ARTISTS
Join us Saturday November 16 for a program in conjunction with the exhibition Jia Sung: Chaos, Whims, Lust with Christina Ko, Catalina Ouyang, and Larissa Pham. Each artist will present a piece of writing or body of artwork that expands on themes within Chaos, Whims, Lust, followed by a conversation with Sung.
Catalina Ouyang will read a lyric essay that takes up Journey to the West as a framing conceit. Christina Ko will discuss her body of artworks as they relate to themes in the exhibition such as a hero’s journey and the role of the female figure, subversive space, and the title Chaos, Whims, Lust. Larissa Pham will read from Fantasian, her 2016 novella dealing with themes of identity formation, Asian-American womanhood, and duplicity.
About the Exhibition
Chaos, Whims, Lust is an exhibition by artist Jia Sung that examines the role of the female trickster figure, replacing canonized patriarchal motifs in folklore with narratives of sisterhood, matriarchy, and rebellion. Comprised of over fifty figurative ink and gouache drawings accompanied by handwritten verse and prose poetry, the exhibition takes the form of a spatialized book that reads from right to left around the gallery space.
About the Presenters
Christina Ko is a Korean American artist living and working in Queens, NY. She received her BFA from Cornell University in 2013 and has since then shown her work in Los Angeles, CA, Washington D.C., and in around NYC. Selected exhibitions include: “Downloading Place”, Wave Hill, Bronx, NY (2019); “Fever Lure”, Selenas Mountain Gallery, Brooklyn, NY (2019); “Crossover: East and West”, Korean Cultural Center, Washington D.C. (2018), and “Nightcall”, Public Address Gallery, Brooklyn, NY (2017). Her work has also been featured in Gallery Gurls, the Arcade Project Zine, Hiss Magazine, The Fader magazine, The Washington Post, and Ballpit Magazine.

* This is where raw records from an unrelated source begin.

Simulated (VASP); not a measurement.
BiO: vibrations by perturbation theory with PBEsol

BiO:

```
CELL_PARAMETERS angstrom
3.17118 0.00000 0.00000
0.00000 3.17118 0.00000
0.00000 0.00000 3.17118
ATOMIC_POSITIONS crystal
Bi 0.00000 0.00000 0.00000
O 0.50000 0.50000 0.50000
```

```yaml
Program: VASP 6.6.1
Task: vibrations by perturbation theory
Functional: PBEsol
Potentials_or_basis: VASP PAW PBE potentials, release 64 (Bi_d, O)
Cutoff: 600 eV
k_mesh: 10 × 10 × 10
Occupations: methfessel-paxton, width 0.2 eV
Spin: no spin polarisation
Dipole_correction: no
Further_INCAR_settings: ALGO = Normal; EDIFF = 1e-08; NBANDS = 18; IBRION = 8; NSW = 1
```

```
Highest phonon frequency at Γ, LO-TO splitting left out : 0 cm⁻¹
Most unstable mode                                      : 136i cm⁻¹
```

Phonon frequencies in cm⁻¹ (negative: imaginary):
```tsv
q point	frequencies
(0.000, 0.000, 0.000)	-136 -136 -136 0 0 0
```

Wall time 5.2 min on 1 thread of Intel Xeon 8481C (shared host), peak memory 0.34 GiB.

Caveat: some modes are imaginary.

Catalina Ouyang is a visual artist and child of the Chinese diaspora by way of St. Louis, New Jersey, and a cul-de-sac outside of Chicago. Her non-disciplinary practice spans sculpture, text, installation, performance, video, and participatory projects, among other modalities, exploring the interstices of myth, desire, subjugation, and monstrosity. Ouyang has had solo exhibitions at Rubber Factory (New York, NY), Selena Gallery (Brooklyn, NY), Make Room (Los Angeles, CA), Trestle Projects (Brooklyn, NY), the Millitzer Gallery (St. Louis, MO), and fort gondo compound for the arts (St. Louis, MO). Her work has been included in group exhibitions internationally, including at Helena Anrather (New York, NY), fffriedrich (Frankfurt, Germany), like a little disaster (Polignano a Mare, Italy), Anonymous Gallery (Mexico City, Mexico), projects+gallery (St. Louis, Missouri), No Place (Columbus, Ohio), and Gallery 400 (Chicago, IL). She holds an MFA in Sculpture from Yale University.
Larissa Pham is an artist and writer based in Brooklyn. She is the author of Fantasian (Badlands Unlimited 2016). Pham is the “Devil in the Details” columnist at the Paris Review Daily, and has published essays and criticism in POETRY, The Nation, Art in America, Guernica, Bookforum, Village Voice, and elsewhere. In 2017, Pham was an inaugural Yi Dae Up fellowship recipient from the Jack Jones Literary Arts Retreat. She has taught with the Asian American Writers Workshop and Kundiman.